Nickel-based superalloys belong to a special class of high-performance alloys characterised by a significant amount of nickel. Differences between nickel-based superalloys are usually evident in the material composition, which are customised to produce specific properties depending on the intended use.
The uniqueness of superalloys lies in the design features, most notably mechanical strength, durability, and resistance to several factors that may otherwise damage conventional materials.
Properties of nickel-based superalloys
Superalloys possess a face-centred cubic structure  that interlink the pre-identified metals that are designed to be included in the material. The combination of metallic elements depends on the properties that need to emerge from the alloy.
Some of the most common properties of nickel-based superalloys include:
Ni-based superalloy products such as Inconel 625 exhibit a tensile strength of 690 MPa and a yield strength of 275 MPa. Meanwhile, some other products can reach up to 1125 MPa in yield strength. These figures are significantly higher than those of diamond or titanium.
High heat resistance
What’s unique about Ni-based alloys is their resistance to high temperatures. While some materials experience a decrease in mechanical strength when exposed to high heat , superalloys have an intrinsic thermal protection that keeps the material integrity intact.
Some nickel-based superalloys can withstand temperatures beyond 1200°C, depending on the composition of the alloy.
When exposed to oxidation, superalloys of this kind naturally create a protective oxide phase layer on the surface of the alloy. As a result, the material is able to resist oxidative corrosion . This is the reason why some nickel superalloys are also used in industries where the equipment needs to be submerged in seawater.

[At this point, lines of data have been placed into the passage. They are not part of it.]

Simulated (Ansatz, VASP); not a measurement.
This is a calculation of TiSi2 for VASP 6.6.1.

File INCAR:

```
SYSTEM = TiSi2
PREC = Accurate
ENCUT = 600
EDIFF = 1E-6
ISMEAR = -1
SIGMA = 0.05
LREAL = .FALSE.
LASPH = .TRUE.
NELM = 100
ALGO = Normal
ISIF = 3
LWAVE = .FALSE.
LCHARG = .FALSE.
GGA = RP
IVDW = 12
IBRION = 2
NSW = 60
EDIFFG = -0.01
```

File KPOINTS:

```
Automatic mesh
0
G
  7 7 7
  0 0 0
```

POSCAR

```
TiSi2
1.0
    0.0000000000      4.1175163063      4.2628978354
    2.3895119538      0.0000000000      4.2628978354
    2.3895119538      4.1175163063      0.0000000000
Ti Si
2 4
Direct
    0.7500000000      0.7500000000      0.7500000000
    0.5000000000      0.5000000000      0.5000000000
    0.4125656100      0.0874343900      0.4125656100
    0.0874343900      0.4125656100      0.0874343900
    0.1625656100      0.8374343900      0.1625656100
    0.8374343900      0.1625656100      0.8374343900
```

The weldability of nickel-based superalloys is significantly better than that of other metals and alloys. This may be attributed to the material’s elevated creep resistance and high yield strength.
Examples of nickel-based superalloys
Here are some commonly used nickel-based superalloys available in the market:
- Conventional casting: Rene 80, In-713LC
- Single-crystal alloys: Rene N5, CMSX-10, TMS 138, TMS 173
- Wrought superalloys: Inconel 718, Nimonic 80A
- Powder-processed superalloys: Rene 95, Inconel 100, N18
Inconel is a popular group of Ni-Cr superalloys known for resistance to oxidation and corrosion, as well as high strength even when exposed to extreme temperatures. Some products included in this family of superalloys include Inconel 600, Inconel 625, Inconel 690, and Inconel X-750.
Production and processing
Composition of the superalloy will largely depend on the target use of the material. Nickel superalloys may contain as little as 2 other metal components, or up to as high as 10 alloying elements comprising close to half of the entire alloy weight.
When fused with solutes such as titanium or aluminium, an equilibrium microstructure composed of gamma and gamma-prime is formed. The latter provides the superalloy with its characteristic strength in the presence of elevated temperature .
Superalloys may be manufactured in different forms such as powder, wrought, or cast, and it’s the same condition with nickel-based superalloys .
Ni-based cast superalloys absorb material strength through either solid solution treatment or precipitation strengthening. Common elements that provide solid solution strengthening include chromium, cobalt, iron, molybdenum, niobium, tantalum, and tungsten.
Heat treatment fortifies the intrinsic strength of the superalloy. This process may be carried out through high solution annealing, low solution annealing, and stress relief.
Applications of nickel-based superalloys
Owing to its excellent heat resistance, nickel-based superalloys are perfect components for high-speed and high-friction applications that generate heat. The material has found its way in the manufacturing of engine parts and accessories for aircraft and aerospace equipment.
Combustion vessels are expected to experience extremely high temperatures, and this is where Ni-based alloys are best used.
Similar to combustion equipment, steam turbine power plants require temperature-resistant materials such as nickel-based superalloys to keep the system preserved and intact.
With the combination of corrosion resistance and material strength in the face of extreme heat, this kind of superalloy works well in the nuclear industry. Some nuclear plants use nickel-based superalloys for the reactor core, control rod, and similar parts.